This Greenhouse Is Planting the Seeds of Community Engagement in Kilbourn Park
While Millennium Park, Humboldt Park, and Jackson Park are some of the city’s biggest and most widely recognized parks, smaller greenspaces throughout the city make big differences in their communities.
In the small North Side neighborhood of Kilbourn Park, located just south of Old Irving Park, the Friends of Kilbourn Park Organic Greenhouse grows thousands of plants, showing its community the beauty and benefit of gardening.
The Greenhouse Mission
The greenhouse, located within the larger Kilbourn Park, was designed in the late 1920s. In 2007, Friends of the Kilbourn Park Organic Greenhouse formed as a volunteer group dedicated to securing funding and support for the greenhouse.
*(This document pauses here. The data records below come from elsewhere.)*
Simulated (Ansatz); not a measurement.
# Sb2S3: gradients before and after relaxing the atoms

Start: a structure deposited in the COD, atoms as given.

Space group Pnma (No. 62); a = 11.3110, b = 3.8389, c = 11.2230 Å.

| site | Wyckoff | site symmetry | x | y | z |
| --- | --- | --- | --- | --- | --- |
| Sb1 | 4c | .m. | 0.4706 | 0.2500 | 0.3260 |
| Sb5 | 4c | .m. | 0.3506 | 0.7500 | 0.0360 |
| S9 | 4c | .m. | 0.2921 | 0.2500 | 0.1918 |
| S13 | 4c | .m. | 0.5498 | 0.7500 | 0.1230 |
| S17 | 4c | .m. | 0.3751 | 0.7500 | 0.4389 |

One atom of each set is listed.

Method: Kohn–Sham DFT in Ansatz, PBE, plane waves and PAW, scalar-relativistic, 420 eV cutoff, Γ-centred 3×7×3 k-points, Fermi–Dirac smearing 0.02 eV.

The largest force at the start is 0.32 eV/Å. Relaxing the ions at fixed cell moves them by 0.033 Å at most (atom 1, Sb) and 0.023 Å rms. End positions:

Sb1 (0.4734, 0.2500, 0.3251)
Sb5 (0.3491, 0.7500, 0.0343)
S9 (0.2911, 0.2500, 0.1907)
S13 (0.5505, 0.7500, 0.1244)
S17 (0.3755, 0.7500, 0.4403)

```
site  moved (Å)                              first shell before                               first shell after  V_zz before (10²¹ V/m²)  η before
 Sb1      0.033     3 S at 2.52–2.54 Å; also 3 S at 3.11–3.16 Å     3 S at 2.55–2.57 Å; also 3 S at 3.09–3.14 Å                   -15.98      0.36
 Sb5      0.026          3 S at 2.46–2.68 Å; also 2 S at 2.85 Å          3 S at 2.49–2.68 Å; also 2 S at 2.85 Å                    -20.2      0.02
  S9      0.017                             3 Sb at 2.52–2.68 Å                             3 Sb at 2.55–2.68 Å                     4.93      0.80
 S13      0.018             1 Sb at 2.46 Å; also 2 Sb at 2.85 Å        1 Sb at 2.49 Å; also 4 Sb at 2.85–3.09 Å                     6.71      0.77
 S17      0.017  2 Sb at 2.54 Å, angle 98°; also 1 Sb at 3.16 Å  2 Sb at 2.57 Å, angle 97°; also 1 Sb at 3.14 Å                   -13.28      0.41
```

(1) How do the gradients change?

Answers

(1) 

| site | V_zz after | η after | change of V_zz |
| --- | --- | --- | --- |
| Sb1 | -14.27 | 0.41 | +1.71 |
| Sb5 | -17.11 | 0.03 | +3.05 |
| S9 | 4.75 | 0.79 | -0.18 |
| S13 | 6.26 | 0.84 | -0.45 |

“The mission of the organization is first and foremost to teach gardening practices that are organic and environmentally sustainable,” Friends of Kilbourn Park Organic Greenhouse President Lourdes Valenzuela told Neighborhoods.com.
Valenzuela got involved with the greenhouse in 2013, first as a visitor and then as a member and leader of the core group of volunteers that makes up the Friends organization. That core group of about 10 people meets monthly to discuss fundraising and event planning for the greenhouse.
Beyond that core group, hundreds of people volunteer their time and attend workshops on sustainable gardening and healthy eating—many of which are organized by Friends volunteer Renee Costanzo.
Engaging the Community
“Some people feel like they have to go somewhere far away to learn about organic food and gardening, but there is something right here in their own neighborhood,” Valenzuela says.
Friends of Kilbourn Park Organic Greenhouse makes organic gardening accessible. People and families who never planted anything before can come learn the basics of healthy growing and cooking with fresh, organic food. The greenhouse also holds classes on topics, such as propagation, for more advanced gardeners.
People can take those skills home or put them to use right at the park. The greenhouse has community garden plots available for rent, ensuring no one has to be limited by a lack of space at home.
An annual plant sale is Kilbourn Park Organic Greenhouse’s biggest event of the year. Starting in January and February, volunteers begin the growing process for the sale in May. Hundreds of different plants—including vegetables, herbs, and flowers—are grown from seed to meet the demands of the community. Each year, the Friends group reevaluates what to grow based on what people want. One year there was too much kale, and another year, there weren’t enough jalapeños.
After the sale is over, Friends ensures nothing goes to waste. “We give whatever is leftover away to churches, nursing homes—anywhere that can use and plant what we have,” Valenzuela says.
Beyond learning how to garden, Friends of Kilbourn Park Organic Greenhouse also hosts events just to get people into the garden. Over the summer, they hosted an Evening in the Garden with live music, food, and drinks. They’ve also organized yoga classes in the greenhouse.
Friends of Kilbourn Park Organic Greenhouse also actively fosters partnerships to get people involved. The group works with the Kilbourn Park Advisory Council and the office of Ald. Ariel Reboyras (30th Ward) to keep in touch with the community’s needs and support the greenhouse’s activities.
Friends also connects with local high schools as well as the University of Illinois Extension: Illinois Master Gardeners program. Next, the greenhouse is looking to form a lasting relationship with a food bank.
“The community is growing and changing. Townhomes are being built, and more young families are coming here. We want to get to know the new community and make sure they are aware of the greenhouse,” says Valenzuela.
Finding New Ways to Be a Valuable Resource
In addition to running events, Friends of Kilbourn Park Organic Greenhouse actively seeks funding for the greenhouse. Recently, they secured a $25,000 grant to create a natural play space for kids. Work has already begun on the play area, and it’s expected to be done in early spring. The greenhouse is also upgrading some its children’s planting areas.
Friends uses everything at its disposal—from social media to word of mouth—to get people involved. While some people come from within the community and others from even farther away, Valenzuela still wants to find more ways to bring the neighborhood’s residents to the greenhouse.
“You would be amazed at how many people said they didn’t know the greenhouse existed,” she says. “It is a beautiful spot that is only getting better through the years.”